MF Global was a middleman with no history or culture of proprietary trading. By 2011, MF’s bets on Italian and other Euro-denominated debt soured. The company experienced several trading days when it was insolvent, save for improper transfers of some $900 million from customer accounts. Eventually, a whistle was blown, and the game was up.
Under the bus
In a 2013 Congressional Hearing, Corzine threw his Assistant Treasurer Edith O’Brien under a bus, saying she had made unauthorised transfers. O’Brien pleaded the fifth amendment in the same hearings. After several rounds of investigations and litigation in 2017, Corzine accepted a $5m fine as part of a settlement with the futures regulator, the CFTC.
Three Enrons in Wakefield
The people of Iceland were the world’s most wronged modern-day internal bank heist victims. By 2008 three Enron-scale frauds surfaced in a country with a population the size of Wakefield. By mid-2008, the combined gross assets of Kaupthing, Landsbanki and Glitnir were more than 11x that of Iceland’s GDP (about 10x the global average).

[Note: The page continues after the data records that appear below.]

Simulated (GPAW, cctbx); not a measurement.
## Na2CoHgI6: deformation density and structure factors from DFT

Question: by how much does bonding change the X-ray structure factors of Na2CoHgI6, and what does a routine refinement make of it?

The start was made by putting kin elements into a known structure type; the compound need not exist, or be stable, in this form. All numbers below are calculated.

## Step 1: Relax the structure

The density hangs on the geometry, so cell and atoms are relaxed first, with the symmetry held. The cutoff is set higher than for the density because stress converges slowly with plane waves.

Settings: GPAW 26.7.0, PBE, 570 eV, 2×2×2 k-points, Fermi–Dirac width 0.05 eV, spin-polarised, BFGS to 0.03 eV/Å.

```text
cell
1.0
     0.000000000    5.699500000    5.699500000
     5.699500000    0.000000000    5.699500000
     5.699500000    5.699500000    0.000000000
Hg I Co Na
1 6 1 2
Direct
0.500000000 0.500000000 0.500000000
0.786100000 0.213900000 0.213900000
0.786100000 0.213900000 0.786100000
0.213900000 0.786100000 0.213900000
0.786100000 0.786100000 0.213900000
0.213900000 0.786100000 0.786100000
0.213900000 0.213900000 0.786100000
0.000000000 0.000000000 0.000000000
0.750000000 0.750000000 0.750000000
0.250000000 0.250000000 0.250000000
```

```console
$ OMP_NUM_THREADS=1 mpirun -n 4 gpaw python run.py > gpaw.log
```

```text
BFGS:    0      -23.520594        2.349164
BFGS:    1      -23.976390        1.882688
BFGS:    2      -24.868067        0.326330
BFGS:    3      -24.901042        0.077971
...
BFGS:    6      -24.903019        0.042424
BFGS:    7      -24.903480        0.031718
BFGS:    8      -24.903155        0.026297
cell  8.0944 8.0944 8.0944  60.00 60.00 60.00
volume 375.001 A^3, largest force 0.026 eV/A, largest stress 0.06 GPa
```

In his book, Iceland’s Secret, the Untold Story of the World’s Biggest Con, Jared Bibler gives a fly-on-the-wall account of the systemic looting of Iceland’s banks. In particular, Bibler shows how being inside the protective ring of incompetent (or worse) regulators makes this type of bank job easier.
Bye, and thanks for the fish
Over a few days in 2008, Iceland’s banks were closed and liquidated, wiping out shareholders and foreign depositors. Ninety per cent of Iceland’s Stock Exchange value dissolved, and 400 000 depositors in popular (“low-risk, high-return”) Icesave accounts in the Netherlands and the UK lost access to their money.
Bibler details how over many years before 2008, the Icelandic banks were creating loans to fictional accounts used to buy the banks’ shares. Depositors unwittingly took equity risk in the banks via the simple but repellent distortion of the method of bank money creation described by JK Galbraith in his book Money, whence it came and where it went. Bernie Madoff confessed much the same Ponzi scheme principle to his sons later the same year. The only way to prevent this scheme from unravelling is to grow more quickly. Madoff knew the game was up and confessed. Icelandic bank chiefs held out by denial and prevarication. Most of them ended up in prison.
Fast forward to 2022, and the recent events surrounding SBF, FTX.com and Alameda Research are happening at warp speed. Furthermore, the principal suspect, SBF, the son of two Stanford law professors, is singing like a canary to media outlets. Much is inconsistent, but he thinks it is helpful to claim incompetence and a lack of oversight. Notably, he spent much of the last year pushing hard for the protective moat of greater industry regulation.
Magic money box
Bankman-Fried effectively implicated himself on a Bloomberg Odd Lots podcast episode from April. Here (from 21 minutes), he described to co-hosts Joe Weisenthal and Tracy Alloway and guest Matt Levine how crypto yield farming is like making magic money boxes whose tokens they spew have value only because other people agree they do. The podcasters smirked knowingly, but few people picked up SBF’s blatant admission of operating a Ponzi scheme, least of all Bloomberg, which along with the NY Times, wrote glowingly of Bankman-Fried’s philosophy of “effective altruism.” (A philosophy he later described as just PR bullshit).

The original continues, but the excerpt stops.